Volunteer working parties have managed to clear fallen branches and mark with hazard tape some of the twenty or so trees on Monken Hadley Common which were brought down in Storm Eunice.


But several footpaths remain blocked, and walkers are being urged to steer clear of unstable uprooted trees until they can be cut up and removed by tree surgeons.

Volunteer Linden Reilly, who has been documenting and photographing their work, urged people visiting the woods and common land, which stretches over 78 hectares, to be extra careful.

“Several of the trees just snapped in half, other were uprooted, and some have fallen over footpaths. Others are leaning precariously across where people walk, so do take care.

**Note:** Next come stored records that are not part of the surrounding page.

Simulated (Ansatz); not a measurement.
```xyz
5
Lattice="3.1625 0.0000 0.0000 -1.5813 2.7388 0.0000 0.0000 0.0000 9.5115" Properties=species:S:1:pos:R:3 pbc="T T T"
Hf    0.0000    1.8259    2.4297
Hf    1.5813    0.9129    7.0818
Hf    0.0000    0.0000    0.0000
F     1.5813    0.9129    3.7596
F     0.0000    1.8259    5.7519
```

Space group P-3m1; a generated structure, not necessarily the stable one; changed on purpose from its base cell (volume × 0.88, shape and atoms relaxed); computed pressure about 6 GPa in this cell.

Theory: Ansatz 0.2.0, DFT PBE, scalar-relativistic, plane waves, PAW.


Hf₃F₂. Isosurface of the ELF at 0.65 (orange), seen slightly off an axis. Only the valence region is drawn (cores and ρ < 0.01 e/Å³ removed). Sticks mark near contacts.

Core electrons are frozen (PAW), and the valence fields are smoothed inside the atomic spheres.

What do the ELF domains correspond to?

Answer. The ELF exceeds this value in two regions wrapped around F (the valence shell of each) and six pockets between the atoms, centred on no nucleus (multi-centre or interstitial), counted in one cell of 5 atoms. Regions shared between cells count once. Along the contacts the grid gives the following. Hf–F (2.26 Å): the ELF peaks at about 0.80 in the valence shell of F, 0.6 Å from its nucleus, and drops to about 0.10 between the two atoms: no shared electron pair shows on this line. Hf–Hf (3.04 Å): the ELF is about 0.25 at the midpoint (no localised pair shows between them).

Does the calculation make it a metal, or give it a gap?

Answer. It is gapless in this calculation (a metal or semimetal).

“Some of the trees that keeled over smashed into other trees on their way down. The branches and trunks are tangled together and propped up precariously.

“Walkers should avoid any branches or trunks that are caught in the tree canopy and could fall, particularly after storms and high winds.

“Hadley Common has semi-natural woodland and walkers should make sure their children and dogs don't go near any branches and tree trunks that are dangerously balanced.

“We will have to wait for tree surgeons to tackle the biggest trees, but some of the dangerous spots are marked with hazard tape.”

The working parties found that over 20 large trees were brought down during Storm Eunice, an intense extratropical cyclone on Friday 18 February.

Older volunteers say they had not seen anything like February’s storm since the Great Storm of October 1987 which also left a trail of destruction across the country.

One major challenge was to clear a large fallen tree from the footpath that forms part of the London Loop.

Another priority for the working parties, which go out on Tuesday and Thursday mornings, has been to clear ditches across the common which had been blocked by branches and tree trunks.

“With so much rain recently, we have to keep the ditches clear otherwise the water backs up and can cause problems.”